Server processors are designed to deliver high throughput at low latency.
As a result, these processors are usually equipped with a few tens of
latency-optimized compute engines or processing cores. Meeting the
instruction and data demand of these cores requires a deep cache hierarchy
between the compute engines and the main memory. The last level of the
on-die SRAM cache hierarchy and the memory-side DRAM cache have lately
attracted significant attention from the researchers as well as industry
practitioners. In this talk, I will discuss some of the important
performance issues in the design of the on-die last-level SRAM cache and
the memory-side DRAM cache and their solutions arising from our research.

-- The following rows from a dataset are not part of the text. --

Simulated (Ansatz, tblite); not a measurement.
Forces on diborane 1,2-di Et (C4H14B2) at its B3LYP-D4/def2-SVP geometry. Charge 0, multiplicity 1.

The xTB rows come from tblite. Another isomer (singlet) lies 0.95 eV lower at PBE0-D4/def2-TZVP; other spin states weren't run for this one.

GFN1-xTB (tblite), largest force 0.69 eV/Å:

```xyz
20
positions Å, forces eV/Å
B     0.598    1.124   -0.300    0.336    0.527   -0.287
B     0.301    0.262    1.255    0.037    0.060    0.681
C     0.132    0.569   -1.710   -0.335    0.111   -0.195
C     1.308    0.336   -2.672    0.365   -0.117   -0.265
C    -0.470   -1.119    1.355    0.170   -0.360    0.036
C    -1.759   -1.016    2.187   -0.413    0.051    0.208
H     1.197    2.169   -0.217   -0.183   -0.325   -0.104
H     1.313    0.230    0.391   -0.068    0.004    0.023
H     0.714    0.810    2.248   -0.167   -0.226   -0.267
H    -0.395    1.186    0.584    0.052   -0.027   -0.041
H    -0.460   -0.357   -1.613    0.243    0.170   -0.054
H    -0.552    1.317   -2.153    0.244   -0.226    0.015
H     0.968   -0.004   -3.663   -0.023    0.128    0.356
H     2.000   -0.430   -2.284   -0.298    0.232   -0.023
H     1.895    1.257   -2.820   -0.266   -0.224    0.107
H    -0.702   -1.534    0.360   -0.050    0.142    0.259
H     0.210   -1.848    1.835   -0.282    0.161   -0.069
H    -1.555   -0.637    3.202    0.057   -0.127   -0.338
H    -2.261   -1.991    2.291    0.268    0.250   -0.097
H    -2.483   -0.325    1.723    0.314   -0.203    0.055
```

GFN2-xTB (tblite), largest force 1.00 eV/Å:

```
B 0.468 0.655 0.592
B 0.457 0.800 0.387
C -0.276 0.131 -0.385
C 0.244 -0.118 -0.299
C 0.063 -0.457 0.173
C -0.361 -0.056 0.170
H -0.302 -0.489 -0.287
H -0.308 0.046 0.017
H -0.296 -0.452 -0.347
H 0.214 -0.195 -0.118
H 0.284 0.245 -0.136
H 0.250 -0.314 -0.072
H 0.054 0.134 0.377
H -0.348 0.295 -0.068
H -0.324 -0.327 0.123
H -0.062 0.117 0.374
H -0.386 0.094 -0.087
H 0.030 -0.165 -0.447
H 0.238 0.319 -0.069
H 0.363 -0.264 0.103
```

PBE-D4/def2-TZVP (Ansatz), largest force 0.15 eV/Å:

In particular, optimization of hit latency and miss count for the on-die
last-level SRAM cache and efficient maintenance of coherence information
across the on-die cache hierarchy will be discussed. For the memory-side
DRAM cache, I will touch upon the fundamental trade-offs between hit rate
and bandwidth optimization and discuss a few techniques to improve the
bandwidth delivery in systems equipped with such caches.

This talk will present a sampling of my research contributions of roughly
one decade done in collaboration with my students at IITK and external
collaborators primarily from Intel Microarchitecture Research Lab at
Bangalore and Intel Architecture Group at Bangalore and Haifa.